A meta-analysis of small-plot trial data to examine the relationship between crop development and environmental conditions in canola

Project Summary

Overview

Canola emergence rates vary widely with management practices and field conditions, thus it is difficult to know the specific seeding density required to achieve the optimum plant population for maximizing canola yields. It would be beneficial for growers to know the precise range of emergence rates that can be expected based on their practices as well as the local environmental conditions.

Purpose

The objective of this project was to utilize archived small-plot canola agronomic trial data and corresponding regional weather data to conduct a meta-analysis to examine the relationship between environmental conditions and canola emergence.

More specifically, the aim was to quantify:
1) The variability in canola emergence rates in response to environmental conditions.
2) The variability in maturity and survivability in response to plant density and environmental conditions, across the canola growing region.

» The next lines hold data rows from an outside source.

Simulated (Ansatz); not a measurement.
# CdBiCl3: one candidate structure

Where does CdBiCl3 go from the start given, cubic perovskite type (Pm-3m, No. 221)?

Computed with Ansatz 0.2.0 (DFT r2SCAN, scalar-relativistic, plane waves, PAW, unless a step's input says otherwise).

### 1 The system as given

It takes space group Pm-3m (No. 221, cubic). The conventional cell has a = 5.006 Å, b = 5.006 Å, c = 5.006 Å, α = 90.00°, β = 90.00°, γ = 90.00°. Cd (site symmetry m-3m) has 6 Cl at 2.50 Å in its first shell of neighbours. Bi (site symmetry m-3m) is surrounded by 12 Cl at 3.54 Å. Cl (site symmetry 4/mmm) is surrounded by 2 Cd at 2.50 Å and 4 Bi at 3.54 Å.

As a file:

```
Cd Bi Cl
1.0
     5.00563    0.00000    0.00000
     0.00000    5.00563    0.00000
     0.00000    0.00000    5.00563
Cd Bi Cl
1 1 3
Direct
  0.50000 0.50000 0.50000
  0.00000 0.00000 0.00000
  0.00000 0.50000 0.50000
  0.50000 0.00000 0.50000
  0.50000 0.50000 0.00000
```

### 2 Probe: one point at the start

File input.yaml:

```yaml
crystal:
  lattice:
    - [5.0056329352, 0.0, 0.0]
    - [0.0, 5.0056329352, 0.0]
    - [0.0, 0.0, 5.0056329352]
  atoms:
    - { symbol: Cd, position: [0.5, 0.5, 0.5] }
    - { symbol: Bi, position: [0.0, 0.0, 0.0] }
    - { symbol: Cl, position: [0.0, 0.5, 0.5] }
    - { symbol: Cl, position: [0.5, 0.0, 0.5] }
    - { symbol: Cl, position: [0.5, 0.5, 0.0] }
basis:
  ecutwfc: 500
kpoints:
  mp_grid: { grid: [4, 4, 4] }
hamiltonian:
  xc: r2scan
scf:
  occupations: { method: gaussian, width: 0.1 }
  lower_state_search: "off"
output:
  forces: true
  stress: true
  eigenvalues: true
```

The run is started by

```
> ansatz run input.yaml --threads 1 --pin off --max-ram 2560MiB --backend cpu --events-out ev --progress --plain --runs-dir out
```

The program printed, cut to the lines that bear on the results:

Growers will become more profitable by maximizing the value of their seed investment, and by more consistently achieving the target plant population recommended for optimizing productivity. The use of archived canola agronomic trial data also provides a value-added use of previous research investments.

Analysis

Agronomic and environmental data from 12 different projects conducted across a total of 47 site-years in Saskatchewan and Manitoba from 2013-2022 were used in the analysis. Single-variable regression and two-variable interaction models with mixed effects were used to examine the effects of individual management and environment variables and their interactions on the percent emergence of canola.

Results

While the overall average field emergence observed in canola production was 60.7%, values ranged from 20-30% to 80-90%, which could be explained by management and environmental variables. Seeding date and average air temperature before and after seeding were the most influential variables and appeared to be related to soil moisture.

Seeding density, seeding date, seed-placed fertilizer, and average pre- and post-seeding air temperature all had negative effects on the percent emergence of canola, while pre- and post-seeding precipitation had positive effects on emergence. The negative effects of seeding date and temperature could be related to soil moisture.

Pre-seed precipitation was more influential than post-seed precipitation, varying from approximately 53% to 72% emergence over the range of values. Canola emergence varied from 57% to 73% over the range of post-seed precipitation observed in the dataset.

The effect of seed-placed fertilizer (nitrogen, phosphorous, and/or sulphur) on canola emergence varied with seeding date, pre-seed precipitation, and post-seeding temperature. The effects of seeding density varied with seeding date, pre-seed precipitation, and pre-seed temperature. Interacting effects between management and environmental variables were more likely under more ideal conditions of the most influential variables, specifically earlier seeding dates, lower average temperatures, and higher precipitation.

More specifically, the interaction between seeding date and seed-placed fertilizer showed that seed-placed fertilizer had little effect on canola emergence when seeded later. When seeded earlier, there was a significant decrease in emergence with increasing rates of seed-placed fertilizer. The later seeding date appears to have a stronger effect on canola emergence than seed-placed fertilizer. The emergence rate is already significantly lower with later seeding dates and so seed-placed fertilizer simply has a relatively lower influence on emergence overall when seeding is late.

Conclusions

Adjusting seeding densities under certain conditions can help achieve the optimum plant populations for maximizing canola yields. Seeding rates may need to be increased when seeding at a later seeding date, when high average temperatures or low precipitation are observed before seeding, or expected after seeding.